Prolonged period of low interests rates will create significant future challenges to the strength of pension schemes, according to the European Insurance and Occupational Pensions Authority (EIOPA).
Based on the results of its stress test, defined benefit (DB) and hybrid schemes appeared to be vulnerable to a sudden drop in interest rates, an increase in inflation, and to a severe drop in asset prices.
However, comparing with these scenarios, the schemes demonstrated relative resilience to a permanent decrease of 20% in mortality rates.
The test also found defined contribution (DC) plans were sensitive to the current low interest rate environment, resulting in lower returns on assets in the accumulation phase.
EIOPA said for these schemes, pension levels strongly depended on the time which plan members have before retirement.

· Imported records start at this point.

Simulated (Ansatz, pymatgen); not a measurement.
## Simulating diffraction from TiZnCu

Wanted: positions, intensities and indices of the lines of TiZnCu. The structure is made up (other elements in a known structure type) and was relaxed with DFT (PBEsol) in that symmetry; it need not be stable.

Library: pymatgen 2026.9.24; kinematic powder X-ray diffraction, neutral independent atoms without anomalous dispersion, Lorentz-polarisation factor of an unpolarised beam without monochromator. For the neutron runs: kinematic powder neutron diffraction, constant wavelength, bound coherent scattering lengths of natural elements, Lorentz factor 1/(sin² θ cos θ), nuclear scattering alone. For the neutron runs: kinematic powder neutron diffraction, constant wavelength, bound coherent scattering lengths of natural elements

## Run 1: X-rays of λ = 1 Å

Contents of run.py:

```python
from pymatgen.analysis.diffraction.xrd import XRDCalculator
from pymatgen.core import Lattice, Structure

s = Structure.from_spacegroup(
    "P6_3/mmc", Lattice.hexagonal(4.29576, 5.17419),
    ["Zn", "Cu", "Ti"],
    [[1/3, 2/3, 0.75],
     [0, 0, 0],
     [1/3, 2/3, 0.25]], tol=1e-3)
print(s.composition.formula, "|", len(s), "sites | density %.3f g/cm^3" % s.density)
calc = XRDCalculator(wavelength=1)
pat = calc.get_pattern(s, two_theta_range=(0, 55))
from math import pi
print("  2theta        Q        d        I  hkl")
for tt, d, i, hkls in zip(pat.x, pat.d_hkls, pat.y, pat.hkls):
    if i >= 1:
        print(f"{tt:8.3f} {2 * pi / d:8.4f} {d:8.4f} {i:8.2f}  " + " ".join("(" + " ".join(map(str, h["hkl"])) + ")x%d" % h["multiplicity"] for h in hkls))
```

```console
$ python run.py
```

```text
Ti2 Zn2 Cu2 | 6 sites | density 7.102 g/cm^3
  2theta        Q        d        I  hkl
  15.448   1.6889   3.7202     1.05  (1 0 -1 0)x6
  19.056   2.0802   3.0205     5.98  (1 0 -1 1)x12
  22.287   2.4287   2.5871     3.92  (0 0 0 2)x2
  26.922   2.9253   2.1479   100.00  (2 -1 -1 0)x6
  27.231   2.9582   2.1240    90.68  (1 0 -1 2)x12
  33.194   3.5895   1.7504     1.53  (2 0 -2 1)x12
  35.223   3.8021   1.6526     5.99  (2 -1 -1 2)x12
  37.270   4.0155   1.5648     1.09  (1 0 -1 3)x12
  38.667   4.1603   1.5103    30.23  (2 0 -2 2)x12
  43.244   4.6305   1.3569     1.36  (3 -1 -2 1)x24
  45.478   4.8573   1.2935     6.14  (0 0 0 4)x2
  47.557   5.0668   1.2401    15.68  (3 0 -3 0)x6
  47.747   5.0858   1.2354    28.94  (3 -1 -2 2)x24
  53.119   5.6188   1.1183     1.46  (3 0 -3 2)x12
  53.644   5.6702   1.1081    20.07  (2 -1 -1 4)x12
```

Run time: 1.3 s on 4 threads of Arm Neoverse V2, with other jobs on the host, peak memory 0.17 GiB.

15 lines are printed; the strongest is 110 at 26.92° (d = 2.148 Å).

Eldest members have the highest pension wealth and the least time to recover from price falls of assets, while the youngest are most heavily impacted by long-term low return on assets, according to the watchdog.
Gabriel Bernardino, chairman of EIOPA, said: "While pension plan liabilities have a very long-term nature, it is important that supervisory regimes are prepared to deal with these stresses in a transparent way, be it through appropriate recovery periods, the role of pension protection schemes, increased sponsor's contributions and/or benefit adjustment mechanisms.
"Further work needs to be done to analyse how prolonged adverse market conditions will affect the sponsors' behaviour and the possible consequences for financial stability and the real economy."
The aim of EIOPA's stress test was to access the resilience of DB and hybrid schemes against adverse market scenarios and increased life expectancy and to identify potential vulnerabilities of DC schemes.
The exercise was conducted in 17 countries with pension assets worth more than €500m (£361m), covering at least 50% of their national market.
The member states include Austria, Belgium, Cyprus, Germany, Denmark, Iceland, Ireland, Italy, Luxembourg, the Netherlands, Norway, Portugal, Slovakia, Slovenia, Spain, Sweden and the UK.